I have a question concerning the recommended usage of cudnnHandle_t contexts.
- We are using a caffe implementation of convolutions that use a lot of different cudnnHandles in order to use different cuda streams . see https://github.com/BVLC/caffe/blob/master/src/caffe/layers/cudnn_conv_layer.cpp and https://github.com/BVLC/caffe/blob/master/src/caffe/layers/cudnn_conv_layer.cu
2 According to the cudnn documentation https://docs.nvidia.com/deeplearning/sdk/cudnn-api/index.html#cudnnCreate this seems ok, especially for using different cuda streams (which is the point for this caffe implementation)

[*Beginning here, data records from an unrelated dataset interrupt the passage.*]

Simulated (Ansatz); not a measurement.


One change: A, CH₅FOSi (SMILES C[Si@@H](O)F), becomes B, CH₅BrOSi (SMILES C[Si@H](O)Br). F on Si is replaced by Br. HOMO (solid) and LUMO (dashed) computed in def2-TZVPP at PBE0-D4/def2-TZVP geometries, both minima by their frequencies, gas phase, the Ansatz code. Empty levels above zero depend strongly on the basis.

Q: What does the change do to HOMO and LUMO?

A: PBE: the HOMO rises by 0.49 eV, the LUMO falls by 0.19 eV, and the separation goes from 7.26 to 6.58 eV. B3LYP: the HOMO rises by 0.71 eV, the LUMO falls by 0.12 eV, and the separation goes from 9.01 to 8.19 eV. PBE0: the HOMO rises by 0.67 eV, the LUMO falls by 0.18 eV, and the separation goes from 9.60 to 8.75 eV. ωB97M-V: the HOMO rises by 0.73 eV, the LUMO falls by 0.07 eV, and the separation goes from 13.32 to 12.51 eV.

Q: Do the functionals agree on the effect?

3 when cudnn handles are destroyed, they do not make GPU memory reusable for other processes (at least on our standard ubuntu 18.04 + cuda 10.1 + cudnn 7.6.5 setup), but memory still is reusable by the same process
4 in other implementation, like in pytorch, it seem that some complicated handle pool is used in order to limit handle numbers (ie one per thread), see https://github.com/pytorch/pytorch/blob/master/aten/src/ATen/cudnn/Handle.cpp and https://github.com/pytorch/pytorch/blob/master/aten/src/ATen/cuda/detail/DeviceThreadHandles.h
So my questions are : is there something I am missing concerning some limitation on the usage of cudnnHandles? Is there a way to force full memory release that should be done in addition to cudnnDestroy()? Is the only way to limit memory consumption to use a limited number of cudnnHandles?
THank you a lot !